The interesting thing for this post is not why it failed. The interesting thing is the dataset it produced. Roughly 1,800 support tickets, 47 cancellation surveys with at least two sentences of text, and 300 informal follow-up calls and emails. That is a small sample by Series A standards and an enormous sample by pre-PMF founder standards. Most pre-PMF founders are pattern-matching on twenty-user feedback. Three hundred is the threshold where patterns start being real.

Signal one: outcome over trigger

The single most repeated piece of feedback across Vibe AI tickets was a variant of "I don't want to configure a trigger; I just want it to do the thing". Users would describe the outcome they wanted, the system would translate it into a workflow with triggers and actions, and users would respond with frustration when they had to review and approve the trigger configuration. Roughly forty percent of week-one drop-off was at the trigger-configuration step.
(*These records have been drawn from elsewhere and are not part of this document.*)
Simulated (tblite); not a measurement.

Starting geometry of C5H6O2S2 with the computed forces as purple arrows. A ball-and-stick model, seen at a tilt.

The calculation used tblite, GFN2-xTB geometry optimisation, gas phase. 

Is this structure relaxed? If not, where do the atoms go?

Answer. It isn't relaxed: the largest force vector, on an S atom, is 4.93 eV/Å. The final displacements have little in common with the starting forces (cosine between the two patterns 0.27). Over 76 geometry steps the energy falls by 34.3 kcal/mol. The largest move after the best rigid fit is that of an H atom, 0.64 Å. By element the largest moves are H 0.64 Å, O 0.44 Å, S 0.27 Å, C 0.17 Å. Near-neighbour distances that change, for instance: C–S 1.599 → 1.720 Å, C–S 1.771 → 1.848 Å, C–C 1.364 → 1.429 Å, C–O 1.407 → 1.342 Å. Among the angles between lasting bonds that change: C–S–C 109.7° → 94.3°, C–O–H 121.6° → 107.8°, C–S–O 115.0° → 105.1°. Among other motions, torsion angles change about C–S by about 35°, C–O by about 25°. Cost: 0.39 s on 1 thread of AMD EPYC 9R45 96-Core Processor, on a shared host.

That signal is not subtle. It is the same signal Zapier has been ignoring for a decade. The product-design implication is structural: do not make the user think about triggers at all. Gravity's design choice is that the user describes the outcome, the system runs continuously, and trigger logic is internal. The full argument lives in describe outcome, not workflow; the signal that generated the argument lives in those Vibe AI tickets.

Signal two: persistence over single-shot

The second-most-repeated signal was that users wanted the agent to keep running. Vibe AI's mental model was single-shot: trigger fires, action runs, done. Users wanted "agent runs forever, watching for the conditions, doing the thing". The mismatch showed up in cancellation surveys: "I thought it would keep running" was the literal phrase in eleven of forty-seven surveys, roughly twenty-three percent.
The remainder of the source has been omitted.